Kikkoman, manufacturer of traditionally brewed soy sauce, recently hosted a groundbreaking ceremony for a new production facility in Jefferson, Wisconsin.

Kikkoman has played a role in the Wisconsin economy for more than half a century. In 1973, with the opening of Kikkoman Foods, Inc. (KFI), in Walworth, Wisconsin, the company transformed farm fields into what has now become the highest-producing soy sauce facility in the western world.

Since then, Kikkoman has forged partnerships and friendships within the Walworth community and has contributed more than $17 million to charitable causes in the local community and beyond. 

Now, the company is investing at least $800 million in the new Jefferson facility, as well as expansion initiatives at its Walworth plant—an investment that will create 83 new jobs over 12 years.

After several years of consideration and a nationwide search, Kikkoman came back to Wisconsin, choosing the community of Jefferson from among 64 Midwestern locations. Set on a 100-acre lot at the heart of what will be the 200-acre Food and Beverage Innovation Campus, the 240,000-sq.-ft. KFI Jefferson facility will conduct state-of-the-art food manufacturing.

The plant will be fully integrated and highly automated using mobile technology. It has been designed for flexibility, speed, efficiency and scalability, with the ability to make smaller or larger batch sizes as needed. And in keeping with Kikkoman's commitment to sustainability and stewardship, the facility will reduce CO2 emissions by installing energy-efficient equipment, minimizing waste and using renewable energy.

The new facility will produce soy sauce and soy sauce–related seasonings, including teriyaki sauce, with the first shipments of soy sauce planned for the fall of 2026.
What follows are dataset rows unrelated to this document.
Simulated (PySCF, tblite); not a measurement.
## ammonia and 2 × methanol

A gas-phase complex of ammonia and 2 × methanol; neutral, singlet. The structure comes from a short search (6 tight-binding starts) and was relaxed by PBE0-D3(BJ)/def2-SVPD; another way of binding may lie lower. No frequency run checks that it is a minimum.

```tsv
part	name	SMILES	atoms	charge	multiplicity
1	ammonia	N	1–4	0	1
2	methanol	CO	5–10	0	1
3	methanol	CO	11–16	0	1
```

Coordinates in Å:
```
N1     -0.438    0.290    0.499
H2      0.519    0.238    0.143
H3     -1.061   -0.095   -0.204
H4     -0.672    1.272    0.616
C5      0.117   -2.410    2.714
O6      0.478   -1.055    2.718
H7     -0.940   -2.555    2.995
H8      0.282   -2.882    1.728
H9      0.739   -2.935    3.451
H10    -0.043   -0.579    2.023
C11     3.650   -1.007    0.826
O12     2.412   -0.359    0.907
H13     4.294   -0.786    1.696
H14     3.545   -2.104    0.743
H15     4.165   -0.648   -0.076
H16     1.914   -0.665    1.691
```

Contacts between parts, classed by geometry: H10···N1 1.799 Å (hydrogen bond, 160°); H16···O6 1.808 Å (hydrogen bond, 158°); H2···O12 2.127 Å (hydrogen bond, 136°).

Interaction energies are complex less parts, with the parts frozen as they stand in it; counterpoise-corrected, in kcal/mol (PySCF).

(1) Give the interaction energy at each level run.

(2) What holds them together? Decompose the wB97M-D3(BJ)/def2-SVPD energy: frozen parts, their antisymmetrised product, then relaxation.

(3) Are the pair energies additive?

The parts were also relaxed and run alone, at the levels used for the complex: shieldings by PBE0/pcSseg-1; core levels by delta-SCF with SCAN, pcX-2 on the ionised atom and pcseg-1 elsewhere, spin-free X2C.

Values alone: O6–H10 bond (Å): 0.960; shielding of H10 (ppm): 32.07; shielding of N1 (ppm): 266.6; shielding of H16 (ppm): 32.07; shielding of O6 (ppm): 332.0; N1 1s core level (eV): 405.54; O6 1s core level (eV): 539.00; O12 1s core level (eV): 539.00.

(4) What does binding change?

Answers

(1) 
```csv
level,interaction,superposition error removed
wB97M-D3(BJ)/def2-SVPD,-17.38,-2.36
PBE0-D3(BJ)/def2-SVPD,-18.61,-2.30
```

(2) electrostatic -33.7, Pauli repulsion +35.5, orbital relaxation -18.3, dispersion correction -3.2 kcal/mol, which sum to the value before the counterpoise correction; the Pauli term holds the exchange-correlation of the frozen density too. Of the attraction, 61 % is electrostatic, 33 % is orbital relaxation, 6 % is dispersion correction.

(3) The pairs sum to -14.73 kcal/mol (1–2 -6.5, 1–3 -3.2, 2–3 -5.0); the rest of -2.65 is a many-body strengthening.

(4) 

At the ceremony, Wisconsin Governor Tony Evers expressed the state's gratitude to Kikkoman for its long history of collaboration and investment in Wisconsin and confirmed that the Wisconsin Economic Development Corporation will award up to $15.5 million in performance-based tax credits to assist KFI.

"Today's events are a watershed moment in Wisconsin's relationship with a global brand like Kikkoman," Gov. Evers says. "As one of the state's largest trade partners, the strong connection between Wisconsin and Japanese businesses like Kikkoman has been instrumental in driving Wisconsin's economic growth, bolstering innovation and creating valuable employment opportunities for communities and families across the state. Now, we are adding Kikkoman's new facility here in Jefferson to the growing footprint of leading Japanese businesses in Wisconsin, and I'm proud about the promise this relationship continues to hold for Wisconsinites and the future of our state."

Also in attendance were Yuzaburo Mogi, Kikkoman's honorary CEO, chairman of the board, Kikkoman Corporation; Noriaki Horikiri, chairman, Kikkoman Corporation; Osamu Mogi, representative director; senior executive corporate officer, Kikkoman Corporation; Secretary Missy Hughes, CEO, Wisconsin Economic Development Corporation; and Ben Wehmeier; administrator, Jefferson County.

At the ceremony, Mogi spoke to the company's longstanding commitment to the state.

"Today, we are committing to an investment in the community of Jefferson and the state of Wisconsin," Mogi says. "Kikkoman believes in Wisconsin, and we are grateful to this great state for believing in us. Our collaboration began half a century ago as a leap of faith, and today, it continues as a promise of continued growth and cultural connection."